Labour tenants fighting for their right to acquire ancestral land have finally reached a memorandum of understanding with the department of rural development and land reform.
But they remain unconvinced that the department will follow through with the conditions set out in the memorandum, despite a Land Claims Court order that enforces the agreement. The Mwelase case, named after Bhekindlela Mwelase (68), the first land claimant in the three-year class action against the department, affects about 19?000 labour tenants, as well as the family members who live in their homes. Most of the claimants are from KwaZulu-Natal, Mpumalanga and Limpopo.
Suspicions were raised when a critical part of the agreement was amended, without first consulting the claimant’s lawyers. Initially the claimants had asked for an independent specialist — a special master — to be appointed to keep an eye on the department, present regular reports on its activities and ensure that the Labour Tenants Act (1996) was being implemented.
But, according to Thabiso Mbhense, a Legal Resources Centre attorney representing the claimants, the department approached both its clients and the Association for Rural Advancement (Afra) — a nongovernment organisation that advocates for land rights and has been assisting the labour tenants — independently. He said the department’s intent in doing so was to have the agreement changed so that the department could appoint a senior manager from within its own ranks instead.
“They invited our clients to a public speech and they negotiated with our clients on the side without telling us,” he said. According to Mbhense, the department had told him it was unwilling to accept a special master because of fears that it would result in the department’s embarrassment.
“We wanted someone that was going to monitor the implementation of the [Act]. They can’t monitor themselves. A senior person is going to be appointed, but who’s going to monitor the senior person?” he asked.
Tom Draper, the communications officer for Afra, says that his organisation will continue to “consult with the labour tenants and are soliciting their ongoing inputs into any proposals with the department”. “The labour tenants remain understandably sceptical of the department given their failures in the past,” he added. Mbhense said that he was not “optimistic” that the department would comply with the court order. “I’ve been dealing with the department for a number of years and I know that they don’t comply.”

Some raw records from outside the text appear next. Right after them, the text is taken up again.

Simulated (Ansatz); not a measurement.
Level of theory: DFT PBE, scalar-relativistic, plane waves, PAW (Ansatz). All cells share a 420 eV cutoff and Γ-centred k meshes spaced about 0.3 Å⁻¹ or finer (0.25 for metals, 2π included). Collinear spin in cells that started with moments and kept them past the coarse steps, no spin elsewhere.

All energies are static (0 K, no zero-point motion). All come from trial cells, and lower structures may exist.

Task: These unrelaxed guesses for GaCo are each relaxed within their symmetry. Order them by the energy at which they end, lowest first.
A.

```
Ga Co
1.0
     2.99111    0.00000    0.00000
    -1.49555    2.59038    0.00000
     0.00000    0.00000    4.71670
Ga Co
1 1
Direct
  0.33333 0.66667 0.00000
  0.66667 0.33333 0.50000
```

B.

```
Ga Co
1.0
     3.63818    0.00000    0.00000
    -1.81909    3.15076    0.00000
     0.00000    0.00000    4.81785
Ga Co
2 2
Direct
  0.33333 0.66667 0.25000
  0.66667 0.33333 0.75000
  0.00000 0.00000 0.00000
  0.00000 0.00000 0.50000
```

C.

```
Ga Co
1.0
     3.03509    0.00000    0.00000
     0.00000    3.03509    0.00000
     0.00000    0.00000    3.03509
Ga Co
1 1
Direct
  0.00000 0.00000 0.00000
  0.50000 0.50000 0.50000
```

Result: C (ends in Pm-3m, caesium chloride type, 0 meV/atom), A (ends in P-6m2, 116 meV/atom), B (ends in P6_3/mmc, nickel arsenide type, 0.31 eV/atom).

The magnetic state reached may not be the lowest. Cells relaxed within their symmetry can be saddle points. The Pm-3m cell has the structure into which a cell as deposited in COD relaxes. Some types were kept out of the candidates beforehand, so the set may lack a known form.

The Mail & Guardian reported on the case — which has dragged on for 15 years — in March. Some of the disputed land forms part of the rolling green landscape of Hilton College in KwaZulu Natal, one of the most expensive schools in the country.
Meanwhile, the claimants — the majority of whom are elderly — are demanding that their rights are implemented so that they can claim land on which they and their families have lived and worked for generations.